Islands experienced a burst of fame in the mid-2000s with their debut album, Return to the Sea. The band was born out of the ashes of The Unicorns, who released the fantastic Who Will Cut Our Hair When We’re Gone? before disbanding in 2004. The Unicorns had shown lots of promise, so it was welcome news when band mates Nicholas Thorburn (aka Nick Diamonds) and Jamie Thompson (aka J’aime Tambeur) went on to form Islands in 2005.
While it lacked the fun bickering between Thorburn and Penner that made Who Will Cut Our Hair so amusing, Return to the Sea proved that Islands had lost little of the Unicorns’ appeal. Members of Wolf Parade and Arcade Fire made guest appearances, and the album earned a Best New Music stamp from the notoriously finicky reviewers at Pitchfork. The Unicorns were dead — long live Islands.
That’s why it was sad to see Islands release their fourth album, A Sleep and a Forgetting, to virtually nonexistent fanfare last month. The band’s previous two albums, Arm’s Way and Vapours, were both solid records that were nonetheless met with decreasing excitement, and it’s possible that Thorburn’s most recent side project, Mister Heavenly, also stole some of his main band’s thunder.
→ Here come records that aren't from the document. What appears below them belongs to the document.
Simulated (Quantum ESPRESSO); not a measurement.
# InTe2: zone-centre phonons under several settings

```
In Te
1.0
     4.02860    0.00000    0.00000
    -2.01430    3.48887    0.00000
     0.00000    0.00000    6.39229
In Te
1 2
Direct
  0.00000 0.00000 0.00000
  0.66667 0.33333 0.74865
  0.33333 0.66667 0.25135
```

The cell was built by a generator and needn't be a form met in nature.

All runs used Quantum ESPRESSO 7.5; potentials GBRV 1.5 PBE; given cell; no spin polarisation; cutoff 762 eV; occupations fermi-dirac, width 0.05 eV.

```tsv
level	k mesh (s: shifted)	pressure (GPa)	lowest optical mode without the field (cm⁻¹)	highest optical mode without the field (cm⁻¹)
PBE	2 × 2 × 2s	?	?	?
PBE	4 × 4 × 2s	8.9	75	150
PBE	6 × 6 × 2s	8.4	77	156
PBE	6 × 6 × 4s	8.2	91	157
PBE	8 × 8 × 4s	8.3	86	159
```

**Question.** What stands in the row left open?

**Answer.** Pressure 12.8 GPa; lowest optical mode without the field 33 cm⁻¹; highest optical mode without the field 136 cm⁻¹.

Those diminishing returns could be why A Sleep and a Forgetting feels so restrained. The album has an intimate, recorded-in-the-bedroom vibe that suits the introspection of tracks like “No Crying” and “Oh Maria.” The playfulness of Thorburn’s earlier work is still present, but seems content to lurk in the background. A Sleep might not be flashy, but its brisk arrangements and revealing lyrics make it as fascinating as any of Islands’ other albums.